Our Journey

Island raised.

I grew up in my family’s fish plant, Walcan Seafood, on Quadra Island along BC’s inside coast. Technically I grew up in the house 100 meters up the hill from the fish plant, but there was no property boundary in my mind. Every time my mom took her eye off me I raced down the hill, with or without shoes - sometimes without clothes altogether. It was a wonderful playground for my two brothers and me where we would play on the dock, hide in the net loft, and harvest pops from the cupboards and stash them in crevices in the surrounding bluffs, all the while fueled on sugar cubes we grazed from the lunch room.

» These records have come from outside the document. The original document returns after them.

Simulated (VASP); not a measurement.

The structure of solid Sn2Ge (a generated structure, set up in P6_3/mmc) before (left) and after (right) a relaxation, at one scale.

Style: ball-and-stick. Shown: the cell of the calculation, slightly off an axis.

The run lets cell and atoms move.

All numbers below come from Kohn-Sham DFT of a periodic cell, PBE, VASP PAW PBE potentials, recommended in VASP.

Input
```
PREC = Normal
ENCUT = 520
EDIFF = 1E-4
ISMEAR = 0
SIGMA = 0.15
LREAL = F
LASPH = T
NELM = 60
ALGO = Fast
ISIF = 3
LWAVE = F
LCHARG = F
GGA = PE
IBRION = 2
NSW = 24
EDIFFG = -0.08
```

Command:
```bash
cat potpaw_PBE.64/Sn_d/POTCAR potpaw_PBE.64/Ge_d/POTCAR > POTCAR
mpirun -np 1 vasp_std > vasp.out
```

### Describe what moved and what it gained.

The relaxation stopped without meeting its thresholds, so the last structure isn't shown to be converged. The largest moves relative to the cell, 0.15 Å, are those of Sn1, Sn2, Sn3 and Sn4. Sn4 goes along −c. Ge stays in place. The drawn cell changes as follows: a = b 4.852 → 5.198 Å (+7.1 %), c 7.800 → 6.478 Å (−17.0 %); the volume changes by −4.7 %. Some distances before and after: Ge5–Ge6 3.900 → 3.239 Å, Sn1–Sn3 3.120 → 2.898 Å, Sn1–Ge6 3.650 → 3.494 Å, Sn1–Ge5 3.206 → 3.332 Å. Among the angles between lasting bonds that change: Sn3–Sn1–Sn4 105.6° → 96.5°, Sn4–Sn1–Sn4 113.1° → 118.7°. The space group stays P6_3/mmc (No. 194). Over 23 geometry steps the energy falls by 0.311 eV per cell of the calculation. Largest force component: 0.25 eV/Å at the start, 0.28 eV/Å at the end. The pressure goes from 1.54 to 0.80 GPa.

We spent every summer working there. My first shift of work was at the ripe age of six years old. I received $2 per hour to essentially make a mess. My task was to place a salt pellet in every can of salmon before the salmon was added. My dad gave me a quick demo then left me to it with a lidded tote full of empty cans. I could reach all of the outermost cans, but I was too short to reach any rows closer to the center of the tote. My solution was to just grab handfuls of salt pellets and throw them into the air in the general direction of the remaining empty cans. Some got lots of salt, some got none. 

As the years went on I became less of a liability and more of an asset. I spent years working on the salmon roe crew making sujiko and caviar with egg maven Sue Brereton, Mr. Usui and Kazunari san. I spent plenty of time on the slime line and plenty more on the case up crews. Ironically, given my eventual career as a chef, I never worked on the fillet crew.

 urban trained.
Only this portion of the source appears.